<<
>>

Codification and the localization of Islamic law

Codification, as an act of sovereignty, was instrumental in producing local versions of ‘Islamic law’. While this localization of Islamic law is often associated with the rise of the nation state across the Islamic world, the earlier, pre-19th-century codification, or semi-codification proj­ects invite us to include other moments of localization of Islamic law that took place in other polities, such as the Ottoman and Mughal Empires.

In any case, it is worth reiterating, the localization was a result of the intervention of the ruling dynasty or the state.

More generally, the different codification projects throw into sharp relief the tension between the universal and the local in Islamic legal and theological discourses: while some trends in Islamic legal and political thought have tended to emphasize the commitment of the Muslim community to God’s will, which is not territorially bounded, others have been more concerned with defining political and legal spaces where this will could be implemented. As Khaled Abou El Fadl has suggested,

[t]he creation [... ] of a territorial state that is charged with the implementing of the specific and positive rules of Shari'ah law, [. ] is not an Islamic imperative. In effect, this position maintains that political boundaries, legal institutions, and territory need not define that Islamic moral community.34

Indeed, as an ongoing engagement with Revelation, the Islamic tradition(s) have recognized that the divine message was intended to humanity in general, despite the concrete historical circumstances of Revelation (the Prophet was an Arab from a specific tribe who spoke Ar­abic, hence the Qur'an refers to itself as an ‘Arabic Qur’an’). The dividing line was between those who accepted the revealed divine message of the Prophet and constituted the commu­nity of believers (the umma) wherever they may reside, and those who rejected the message, the infidels.

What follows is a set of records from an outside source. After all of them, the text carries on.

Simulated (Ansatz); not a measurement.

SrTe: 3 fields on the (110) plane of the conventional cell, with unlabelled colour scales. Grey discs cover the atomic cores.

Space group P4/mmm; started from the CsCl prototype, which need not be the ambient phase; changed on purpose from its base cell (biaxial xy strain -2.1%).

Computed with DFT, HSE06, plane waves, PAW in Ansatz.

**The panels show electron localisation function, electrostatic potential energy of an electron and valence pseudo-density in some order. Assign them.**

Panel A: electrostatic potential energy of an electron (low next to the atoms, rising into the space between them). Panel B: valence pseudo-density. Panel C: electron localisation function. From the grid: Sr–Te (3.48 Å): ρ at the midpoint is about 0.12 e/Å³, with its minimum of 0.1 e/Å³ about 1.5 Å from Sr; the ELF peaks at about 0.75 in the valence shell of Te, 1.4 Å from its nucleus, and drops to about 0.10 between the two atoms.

To be clear, those jurists never relinquished the ideal of a territorial polity that implements Islamic law in its domains,35 but they also allowed Muslims who did not live in such a polity to remain wherever they were as long as they were able to lead their lives in ac­cordance with the Qur’an and Sunnah of the Prophet. On the other hand, some jurists devel­oped a division of the world into two major domains, the Abode of Islam (the lands that were under Muslim rule) and the Abode of War (the lands that were under non-Muslim rule), and introduced a geographical divide between believers and infidels. These jurists argued that Muslims living in lands ruled by non-Muslims should migrate to the Abode of Islam.36

On a somewhat different level, most jurists kept the Muslim community, and not the spe­cific polity within the Islamic world, their main point of reference. Indeed, the considerable amount of independence from rulers that the jurists maintained enabled Islamic (Sunni) jur­isprudential discourse to remain what Sheldon Pollock has described as ‘cosmopolitan’. This is not to say that Islamic (Sunni) jurisprudential thought has not articulated over the centuries several perceptions of territory and territoriality (beyond the above-mentioned distinction between the Abode of War and the Abode of Islam). For example, it has recognized the property rights of Muslims and non-Muslims over their lands and homes.37 Moreover, jurists have been willing to accept regional judicial differences and customs (often referred to as Urf or 'dda),3it but before the rise of dominant legislating rulers, these concepts referred to local judicial practices and concepts within the broader, supra-territorial legal sphere of the umma.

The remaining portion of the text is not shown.